Recipe name: Social Inclusion for Disaster Response: Integrating Lessons from WASH research to improve Humanitarian Response
Origin of the recipe
Disasters in Malawi occur on a yearly basis and they are no longer unforeseen. The country is vulnerable to disasters due to the impact of climate change manifested through floods, drought, storms and extreme high temperature. There is evidence that rain and snow formation patterns (precipitation patterns) are also changing. In the coming years, it is expected that rainfall will become even more erratic, flooding will increase, high temperatures will become the norm, leading to extended dry periods. These changes have major implications on welfare of man and threaten to undermine development gains across sectors. Malawi’s vulnerability to climate change is exacerbated by and not limited to hydro meteorological hazards.

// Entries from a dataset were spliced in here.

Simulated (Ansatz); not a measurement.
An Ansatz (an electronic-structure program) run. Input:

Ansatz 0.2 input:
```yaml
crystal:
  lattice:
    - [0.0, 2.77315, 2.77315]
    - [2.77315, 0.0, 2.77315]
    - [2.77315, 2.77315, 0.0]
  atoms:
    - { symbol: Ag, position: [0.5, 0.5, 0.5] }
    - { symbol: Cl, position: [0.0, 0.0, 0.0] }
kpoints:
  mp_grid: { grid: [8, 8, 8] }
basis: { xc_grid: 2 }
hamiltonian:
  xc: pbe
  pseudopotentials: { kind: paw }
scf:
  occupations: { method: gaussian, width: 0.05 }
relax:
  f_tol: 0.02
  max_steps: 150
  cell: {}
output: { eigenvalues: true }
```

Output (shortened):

The 2015 floods were the most devastating in terms of geographical coverage, severity of damage and extent of loss. While 15 districts were directly affected, the whole country suffered from the effects. Water and electricity supplies were interrupted and damaged roads and bridges disrupted business and slightly delayed timely response. An estimated 1,101,364 people were affected, 230,000 displaced, 106 killed and 172 reported missing . Economic losses were experienced at different levels: damage in infrastructure, crops and livestock; reduced production due to water and electricity shortage, disruption of economic system in communities where people were displaced; fiscal transfer to disaster response and crowding out of other functions as for weeks manpower concentrated more on disaster response than any other activities.
Plan International, Malawi, follows the Inclusion Charter for the recognition of the needs of different groups of people and the Core Humanitarian Standards on Quality and Accountability. This has added significant value to Plan International Malawi’s humanitarian work.
This recipe focuses on how the Plan International team in Malawi has been able to utilize the key lessons learnt from Water Sanitation and Hygiene (WASH) social inclusion research to improve humanitarian response in areas such as relevance, appropriateness, effectiveness and timeliness.
- The team was able to engage with all affected people, including the most marginalized, to ensure that their views are/were part of all aspects of the response and that they are/were given the platform to make informed decision on issues affected them.
- Data collection was fully disaggregated for different groups of people in order to understand the scale of different needs and respond appropriately
- Capacity development was undertaken for knowledge and skills enhancement for humanitarian actors to help them effectively identify the needs of marginalized groups and deliver an appropriate response.
- Coordination mechanisms were adopted to ensure that all humanitarian organisations guarantee that the needs of all affected people are/were met.
Ingredients for knowledge and experience sharing:
Two informed and articulate presenters:
Herbert Chidaya – Plan International, Malawi (View profile HERE)
Daniel Kapatuka – Plan International, Malawi (View profile HERE)
- 23 representatives comprised of policy makers (Government officials and Donor agencies), United Nations Agencies in Kenya, Humanitarian Practitioners (INGOs), Academia (Universities and Scholars), Civil Society (Disable Peoples Organizations and Older Persons Organisations) and Private sector players (Corporates).
- One roving microphone
- Lots of water
Place all the ingredients into the Amani Conference room at the Boma Hotel and cook evenly at 22 degrees for 45 minutes.
The Plan International Malawi team was able to share the following lessons from their mainstreaming experience:
- A collaboration with two renowned scholars in Malawi resulted in the commissioning of social research and assessments in 2015, to provide a factual basis on the social inclusion approach to be adopted under the WASH response program. These were:
- WASH Social Inclusion Research by Hazel Jones: This research sort to practically and strategically address the rights of marginalized groups (particularly women, girls and people living with disability)
- Assessment of Latrines by Chimwemwe Kapichi: This research focused on the factors that contribute to the strength of latrines to be able to survive or not collapse during disasters
- As a result of the findings of the research initiatives:
- The Plan International Malawi team has been able to deliberate expand its focus to incorporate vulnerable groups such as older persons, people with disabilities, the chronically ill, children and lactating mothers, within its response programs.
- The results from the social inclusion research conducted in Mulanje Malawi, presented Plan International with readily available tools to map people with disabilities, and how to meaningfully assist and work with them in the program.
Recommendations for future practise:
- Social Inclusion is a key component of disaster response, without which, vulnerable groups will be further marginalized hence rendering response initiatives discriminatory and ineffective.
- The following five components should be embedded in humanitarian response to enhance social inclusion: Use of Community Structures, Use of Existing data for response, Sharing of information amongst stakeholders, Improving practices to withstand future occurrences and losses, and Networking.